EDITORIAL: Awards require achievements, not speculation
October 10, 2009
If there were ever a moment that we need a little Kanye West, that time is now.
Because whether you agree or disagree with the president’s politics, there is no question that he’s not qualified for an award reserved for historical giants like Mother Teresa and Martin Luther King, Jr.
But yet the Nobel Committee announced Friday that it would be giving this year’s Nobel Peace Prize to none other than Barack Obama.
That’s where Kanye comes in. We can see him now, rushing the stage at the Nobel award ceremony on Dec. 10:
“Yo, Barack, I’m really happy for you, and I’m going to let you finish, but Beyonce had one of the biggest impacts on world peace in 2009!”

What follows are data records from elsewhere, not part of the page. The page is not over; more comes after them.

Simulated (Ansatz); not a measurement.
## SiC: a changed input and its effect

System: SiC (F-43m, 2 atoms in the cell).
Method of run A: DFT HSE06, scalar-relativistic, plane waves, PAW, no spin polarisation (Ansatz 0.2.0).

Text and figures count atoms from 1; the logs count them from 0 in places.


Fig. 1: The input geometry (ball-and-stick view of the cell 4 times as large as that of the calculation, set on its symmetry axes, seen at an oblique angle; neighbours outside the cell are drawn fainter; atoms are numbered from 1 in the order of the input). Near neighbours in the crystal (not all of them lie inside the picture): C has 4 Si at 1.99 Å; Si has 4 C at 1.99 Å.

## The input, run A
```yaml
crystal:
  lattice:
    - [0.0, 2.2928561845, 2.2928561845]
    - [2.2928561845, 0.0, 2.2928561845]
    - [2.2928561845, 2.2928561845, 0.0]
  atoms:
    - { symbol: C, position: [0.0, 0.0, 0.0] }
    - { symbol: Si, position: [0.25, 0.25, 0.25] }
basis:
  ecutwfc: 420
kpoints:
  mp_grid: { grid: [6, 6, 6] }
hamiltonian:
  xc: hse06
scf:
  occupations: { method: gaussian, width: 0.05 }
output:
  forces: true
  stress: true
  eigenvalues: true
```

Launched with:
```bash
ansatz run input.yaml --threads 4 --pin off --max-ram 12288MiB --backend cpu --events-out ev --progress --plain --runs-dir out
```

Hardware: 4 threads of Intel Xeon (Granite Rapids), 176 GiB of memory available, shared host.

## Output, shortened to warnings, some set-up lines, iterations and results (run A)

Okay, so maybe that’s a stretch. Hearing “Single Ladies” on the radio 750 times a day probably pushed people in the direction of violence, not the other way around.
But if Obama’s impact after less than two weeks in his new job was positive, it couldn’t have been positive by much.
After all, nominations for the prize had to be postmarked by Feb. 1. Obama’s inauguration was on Jan. 20. So the mystery Nobel nominator threw Obama’s name in the hat on the basis of 11 days in office?
That’s like giving 21-year-old Haley Joel Osment the American Film Institute’s Lifetime Achievement Award. Or like canonizing Pope Benedict XVI into sainthood – despite the fact that he’s still alive.
In short, it’s more than a little ridiculous. And everybody seems to know it – even the Nobel committee, which did its best to come up with the most vague and empty rationale possible for Obama’s award.
Unlike Jody Williams’ 1997 Nobel Peace Prize, for her “work for the banning and clearing of anti-personnel mines,” or Muhammad Yunus’ 2006 Nobel Peace Prize for “advancing economic and social opportunities for the poor, especially women, through [his] pioneering microcredit work,” the rationale for Obama’s award sounds like it came out of a random word generator – ”for his extraordinary efforts to strengthen international diplomacy and cooperation between peoples.”
No doubt next year’s award will be given for, “the cooperation between international peoples of efforts in extraordinary diplomatic strength” or, perhaps, for “the effort of strengthening between peoples extraordinarily cooperative international diplomacy.”
Or maybe the Nobel committee should do the noble thing, and simply stop giving an award that has degenerated into such an obvious politicized sham.
Other, obviously less-deserving, top contenders for the 2009 Nobel Peace Prize were Hu Jia, a Chinese human-rights activist serving a three-and-a-half year jail sentence for “inciting subversion of state power and the socialist system,” Colombian senator Piedad Córdoba, who has worked for the release of hostages held by a guerilla group in her country, and Sima Samar, head of the Afghan Independent Human Rights Commission.
President Obama’s accomplishments, whatever they may be, cannot hold a candle to any of these individuals, let alone the greats who have received the award in the past.
Obama, for his part, seems to understand this.
“To be honest, I do not feel that I deserve to be in the company of so many of the transformative figures who’ve been honored by this prize,” he said in a speech.
It’s a sentiment we think we can all agree on.